George Monbiot takes the former view. In a splendid polemical piece in the Guardian he maintains that

“The government’s promises are not made to be kept. They are made to assure us, to distract us, to persuade us to put away our banners and go home quietly like good citizens, because the situation is under control.” Moreover, he argues, the existing protected landscapes offer “no meaningful protection for wildlife and habitats”.

It’s easy to be carried along by Monbiot’s rhetoric much of which reflects the sad reality of conservation in the UK. One might easily become dispirited, but then again there are signs of fundamental change in a positive direction. The Landscapes Review, prepared for the Department for Environment, Food & Rural Affairs (Defra) in 2019, is less colourful in its language than Monbiot but quietly damning of current practice in its own way. In essence it argues that our system of landscape protection fails to focus on much of what needs protection, and the organisations responsible lack the powers and funding adequately to pursue even their limited objectives.

The principal weakness according to the report is a failure of national parks and AONBs to protect nature. Many of our designated areas remain visually attractive but environmentally degraded and it proposes a renewed focus on enabling nature to recover. Those responsible for protected landscapes “must be more urgent about recovery, not just conserving what we have”. To do so they need to have greater powers and influence. As the report says with considerable understatement:

“Our system of landscape protection has been hampered by having little influence over the things which have done most harm to nature. This includes a system of farming subsidies which, although it has improved, for decades rewarded intensification regardless of the consequences.”

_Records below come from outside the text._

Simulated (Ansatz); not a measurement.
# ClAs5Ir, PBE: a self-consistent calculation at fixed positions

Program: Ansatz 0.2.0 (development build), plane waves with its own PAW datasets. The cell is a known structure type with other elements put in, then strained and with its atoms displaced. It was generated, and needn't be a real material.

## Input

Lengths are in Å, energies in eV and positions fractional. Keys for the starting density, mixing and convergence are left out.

The extent of environmental degradation is set out starkly in a new report from Friends of the Earth. Focusing on the need for active policies to help mitigate climate change the report points out that: “some of our most famous national parks have lower woodland cover than some major cities. There’s less woodland cover in the Yorkshire Dales than in London, less in the Peak District than in Leeds, and less in the Lake District than in Sheffield.”

Friends of the Earth also report that, of those sites designated as needing special protection for nature, fewer “are in favourable condition in our national parks (26 per cent) than in England as a whole (39 per cent)”.  Jim Hardcastle, Manager of the Mendip Hills AONB, accepts the criticism. He supports the contention of the Landscapes Review (or the Glover Review as it is sometimes called) that national parks and AONBs lack the authority needed to lead an ambitious agenda focused on nature recovery. He told me:

“This is why the government should implement the Glover Review’s recommendation to strengthen the requirements of public bodies to support the statutory purposes and management plans of national parks.”

Jim is also optimistic about the potential for change arising from the new Environmental Land Management Scheme (ELMS) which is proposed as the cornerstone of post-Brexit agricultural policy. As the charity Rewilding Britain says, it could be: “one of the most important environmental reforms in decades. It could restore nature, and ensure continued healthy ecosystems, by rewarding land managers with ‘public money for public goods’ – that is, by giving subsidies to those whose activities benefit the public.”

Drystone walls are a key feature of the Mendip landscape.

In the South West, conservation organisations are already anticipating the direction of change and positioning themselves to take forward the nature recovery agenda. In Somerset for example the Avalon Marshes project is a leading example of landscape scale conservation; in Dorset this year a new ‘super nature reserve’ was initiated on Purbeck Heath and in August Cornwall was chosen as one of five local authorities to pilot local nature recovery strategies.

Each of the AONBs in the South West are also committed to produce nature recovery plans this year. As they operate over a wider area than conservation charities, or even local authorities, they are perhaps best placed to lead strategic planning on the landscape level changes that are needed to tackle climate change and the loss of wildlife.

So are we dealing with spin or substance? It’s a hard question to answer. It’s clear that the 30 per cent target means a lot less than meets the eye, but then again there’s more going on than you might think. It might be a good time for more of us to get engaged so that we can achieve real progress in protecting our environment.